But the former WEC champ and four-time UFC title challenger is well aware of the friction between WME-IMG and rival agency CAA, whose MMA clients have aligned with the MMAAA.
“In the fight world, that’s like Chael Sonnen and Anderson Silva at the prime of Chael talking about slapping Anderson’s wife on the ass,” he said. “And CAA’s behind this union; it’s their way of getting their hands on the MMA game, I feel like.”

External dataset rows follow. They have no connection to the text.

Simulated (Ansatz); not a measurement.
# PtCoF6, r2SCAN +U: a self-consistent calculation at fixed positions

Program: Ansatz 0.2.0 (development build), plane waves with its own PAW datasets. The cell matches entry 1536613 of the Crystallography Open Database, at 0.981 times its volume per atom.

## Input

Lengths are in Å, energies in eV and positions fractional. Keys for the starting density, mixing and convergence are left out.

Now that he’s transitioning out of professional fighting, Faber presumably would have more time to lend his voice to collective bargaining efforts. The issue is how much time he would have. He is opening a new Team Alpha Male location in his longtime hometown of Sacramento, Calif. He is working on a TV idea with producers from the hit show, “It’s Always Sunny in Philadelphia.” And he has a variety of small businesses in the nutrition industry.
Still, he isn’t opposed to the idea of being a conduit between the talent and promotions.
As one of the more popular and well-known figures in the sport, he enjoyed a good relationship with UFC brass; he was given four chances to win a title in the octagon. He thinks that history could be leveraged into a productive conversation about how to make the sport better for everyone.
“I would rather work with and build a relationship with the UFC brass and be somebody that can say, hey, if you guys don’t want to do a union or be part of a union, let’s talk about some things that could really help us out as fighters,” Faber told MMAjunkie Radio. “I don’t think having three different groups trying to do a union is the answer. If we’re going to do a union, it has to be unified. It has to be one group, and we all have to come to the same conclusion. We have to work with the UFC and say OK, this is what we’re trying to do. I’d like to pick Dana (White)’s brain and Ari Emanuel’s brain and say, ‘Hey, what’s the problem with having a union? Why wouldn’t you want it? Why would you want it? What are some of the good things that a union could do?’
“I don’t think these guys are unreasonable, and they want to take care of people. So I would work as a go-between. I think it makes better sense for good relationships to talk to organizations, and everybody work toward some better ideas.”
Faber expects to visit Las Vegas soon and hopes to meet for an exit interview of sorts with UFC President White. After that, he would like to meet with UFC co-owner Emanuel, with whom he has a somewhat personal connection.
Before Emanuel, the co-CEO of entertainment powerhouse WME-IMG, helped broker a deal to buy the UFC for over $4 billion, Faber briefly served as jiu-jitsu instructor for the executive’s son. Around the same time, he learned of Emanuel’s background as a wrestler.
“I think there’s definitely a voice of reason that could reach that guy because I think he cares about the fighters, as well,” Faber said.
But for the whole thing to work, he said, the other side of the table has to approach the issue as one voice. And that voice needs to be the one that’s really looking out for the long-term interest of fighters.
“It has to be from the right heart, the right place, and with the right people,” Faber said. “I’m going to research it because I definitely am going to be a part of this sport in a lot of different ways.”